Contributing Photographer, Josie Reich

A designer styling models for a fashion show is, at its core, a presenter, just as anyone at Yale who shares a deck of slides during class. The only difference is that in a fashion show, the models wearing the designer’s pieces do most of the presenting. There is no speaker or script. 

Last Saturday, I attended the Neville Wisdom’s Fashion Show on Broadway. The biggest question I was left with was to what extent can a fashion show accurately represent a designer’s ideas and intentions without any explicit explanation?

Fashion is a visual art, and there may be no complete explanation to a show’s meaning or intention that can be communicated verbally. But how is it different from paintings in a museum that are, alternatively, provided with small descriptions?

After the show, I heard a lot of people say that they thought it was great and that they really liked all the unique designs.

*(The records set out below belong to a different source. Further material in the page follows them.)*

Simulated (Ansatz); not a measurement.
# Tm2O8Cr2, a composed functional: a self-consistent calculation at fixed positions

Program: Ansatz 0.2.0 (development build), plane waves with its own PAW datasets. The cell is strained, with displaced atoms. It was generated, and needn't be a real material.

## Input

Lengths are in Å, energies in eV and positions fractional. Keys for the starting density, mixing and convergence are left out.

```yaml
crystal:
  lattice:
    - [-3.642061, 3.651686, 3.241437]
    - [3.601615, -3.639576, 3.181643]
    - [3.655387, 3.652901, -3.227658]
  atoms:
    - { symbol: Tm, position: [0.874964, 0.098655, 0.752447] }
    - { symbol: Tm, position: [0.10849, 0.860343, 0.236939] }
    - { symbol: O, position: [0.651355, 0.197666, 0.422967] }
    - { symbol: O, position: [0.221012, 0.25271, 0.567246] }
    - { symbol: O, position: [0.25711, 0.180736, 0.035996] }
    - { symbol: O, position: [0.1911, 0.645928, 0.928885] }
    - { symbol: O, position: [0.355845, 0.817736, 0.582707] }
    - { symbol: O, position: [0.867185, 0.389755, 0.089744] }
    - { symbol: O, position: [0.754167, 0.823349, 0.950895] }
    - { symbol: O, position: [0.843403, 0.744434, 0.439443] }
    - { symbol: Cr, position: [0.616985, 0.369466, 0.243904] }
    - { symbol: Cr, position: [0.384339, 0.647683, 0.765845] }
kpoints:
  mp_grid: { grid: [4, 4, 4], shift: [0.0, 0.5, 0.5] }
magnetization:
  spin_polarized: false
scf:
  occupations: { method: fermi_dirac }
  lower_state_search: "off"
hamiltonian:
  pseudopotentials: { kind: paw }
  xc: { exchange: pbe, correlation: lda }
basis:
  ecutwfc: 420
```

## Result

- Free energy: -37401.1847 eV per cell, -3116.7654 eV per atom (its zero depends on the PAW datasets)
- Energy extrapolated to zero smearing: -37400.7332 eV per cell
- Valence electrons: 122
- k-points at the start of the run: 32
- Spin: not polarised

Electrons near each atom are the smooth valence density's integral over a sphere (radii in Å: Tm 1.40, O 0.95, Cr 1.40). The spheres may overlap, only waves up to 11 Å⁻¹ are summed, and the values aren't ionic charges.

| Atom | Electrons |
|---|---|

 “I thought the clothes were very innovative,” said Yeji Kim ’25, a volunteer at the event who made sure the set up and overall show went smoothly. “There was an outfit with a purple jacket and pants that I thought was very innovative, like with its patterns and zippers.” 

I completely agree with Yeji. I enjoyed the show because the styles of clothing demonstrated a fresh, unique concept, and there was a great deal of anticipation for each model that walked out with a new outfit. But these aspects were the most I got out of the entire show. If anyone were to ask me what I have learned about the designers from sitting through this fashion show, I probably would not be able to answer. 

After the show, I went to ask Dwayne Moore, one of the designers, about the theme of his collection. “There’s no theme,” he responded. “I thought I was too vague but then I was like, ‘Let me relax.’” 

Looking back, his words were well reflected through his pieces on the runway. His collection, under the name Duss Wayne, displayed little emphasis on accessorization and consisted of pieces in mostly dark, neutral colors. 

Moore also seemed to have a unique take on what he considered as “neutral.” When asked what he considers to be the most versatile type of shoes, he pointed to the shoes he was wearing and replied, “Chicago Jordan 1. I think red is a neutral color.” 

This was certainly the first time I’ve heard anyone associate the color red with the word “neutral,” but the idea was represented in his collection on the runway. The hints of dark red, maroon and purple in his pieces complemented the outfits overall and carefully presented Moore’s unique style. I slowly realized that in Moore’s application, the fact that red didn’t necessarily stand out was enough to show that it might actually serve as a neutral color.

The collections of Dwayne Moore and Neville Wisdom were both displayed on the runway, but no clear distinction was made to indicate what item belonged to which designer. To Wisdom, who was in charge of running the fashion show, and Moore, I asked, “Do you prefer buttons or zippers?” Wisdom seemed indifferent but pointed to Moore, saying that he would have a different answer.

“Definitely zippers for sure,” Moore said. “I don’t even know if I have a reason. It may be just complete aesthetic or function, even.” He pointed out that his pieces did, in fact, have more zippers than buttons. From this point on, I was able to realize that the leather jacket with a silver zipper, the cropped sweater with a silver zipper and silver vest with a silver zipper were probably his works. After being able to distinguish between the pieces, I was finally able to get a better understanding of each designer’s personal style and preferences.

It was only after my conversation with the designers that I realized that there was greater meaning behind the pieces displayed. I believe this is indicative of the fact that fashion shows lack the context that may offer greater value and insight to the audience. Of course, all art is different and this may not apply to all fashion shows, or be the case for everyone, especially those who might go to a show just for the sake of seeing the clothes or watching the models walk. 

After Neville Wisdom’s show, I have come to understand that getting the full experience of a fashion show requires more direct conversations between the designer and viewer. It may be argued that indirect communication is the purpose of visual art, but if the objective is to understand the thought processes of the designers and the deeper meaning behind each fashion piece, would a fashion show – the way they are currently run — really do the best job?